Adani Group-owned Mundra Port and Special Economic Zone Ltd (MPSEZ) has posted net profit of Rs 273 crore for the second quarter ended September 2011, showing a growth of 29 per cent over Rs 212 crore in the same period last year.
Company's revenues for the period rose by 48 per cent at Rs 626 crore against Rs 424 crore last year. Cargo handling at Mundra Port jumped 34 per cent at 16.8 million tonnes against 12.58 million tonnes in the corresponding period last year. Currency fluctuations have caused company the mark-to-market loss of Rs 14 crore during the quarter.
“With every quarterly results, Mundra has been consistently increasing its market position making it today the fourth largest commercial port in India marginally lower than JNPT,” said Gautam Adani, chairman of Adani Group in a media statement on Friday. Currently, MPSEZ holds about 11 per cent to total cargo handling at Indian ports.
At MPSEZ, coal cargo constituted 30 per cent of the total cargo composition, while containers held 26 per cent and crude oil was 16 per cent.
"Major growth has come from coal and crude cargo. However we expected our coal cargo handling to be about 7 million tonnes, which remained at about 5.13 million tonnes during the quarter. Fertilisers and container cargo too contributed to growth," informed B Ravi, CFO, MPSEZ.
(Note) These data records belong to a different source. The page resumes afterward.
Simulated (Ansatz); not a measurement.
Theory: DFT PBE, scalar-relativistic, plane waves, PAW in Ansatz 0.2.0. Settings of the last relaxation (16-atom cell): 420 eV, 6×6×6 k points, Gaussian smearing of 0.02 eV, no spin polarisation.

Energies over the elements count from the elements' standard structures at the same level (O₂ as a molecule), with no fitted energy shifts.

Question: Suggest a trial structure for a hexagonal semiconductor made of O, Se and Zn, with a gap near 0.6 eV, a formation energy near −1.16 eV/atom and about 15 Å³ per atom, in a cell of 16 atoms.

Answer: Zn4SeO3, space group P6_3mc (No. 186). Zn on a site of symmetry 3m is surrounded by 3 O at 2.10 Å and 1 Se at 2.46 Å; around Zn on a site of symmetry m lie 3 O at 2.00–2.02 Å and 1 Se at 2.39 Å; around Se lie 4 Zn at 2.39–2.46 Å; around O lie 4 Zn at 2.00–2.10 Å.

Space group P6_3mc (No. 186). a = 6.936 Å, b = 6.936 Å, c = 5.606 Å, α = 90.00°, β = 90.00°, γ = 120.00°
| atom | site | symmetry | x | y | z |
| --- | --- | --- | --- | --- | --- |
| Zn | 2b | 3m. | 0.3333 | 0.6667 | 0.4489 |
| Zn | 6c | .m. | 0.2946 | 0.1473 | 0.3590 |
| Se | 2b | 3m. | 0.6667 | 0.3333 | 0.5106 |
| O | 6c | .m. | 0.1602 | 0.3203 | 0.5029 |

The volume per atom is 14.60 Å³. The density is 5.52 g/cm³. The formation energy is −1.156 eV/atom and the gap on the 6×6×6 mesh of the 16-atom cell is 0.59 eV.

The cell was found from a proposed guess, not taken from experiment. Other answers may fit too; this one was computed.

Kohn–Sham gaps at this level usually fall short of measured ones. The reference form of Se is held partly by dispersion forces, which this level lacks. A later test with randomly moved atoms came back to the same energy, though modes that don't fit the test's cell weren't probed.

For the half year ended September 2011, MPSEZ has registered net profit of Rs 528 crore up 25 per cent from Rs 423 crore in the same period last year.
Revenues rose by 38 per cent at Rs 1157 crore from Rs 841 crore last year. Cargo handling during the first half period rose by 27 per cent at 31.88 million tonnes against 25.20 tonnes last year.
MPSEZ has laid out capex plan of Rs 3000 crore to 4000 crore towards expansion and setting up of new terminals on Indian shores over the next four to five years.
The funding for the new projects has been tied up. MPSEZ has Rs 3785 crore debt on books as on September 30, 2011.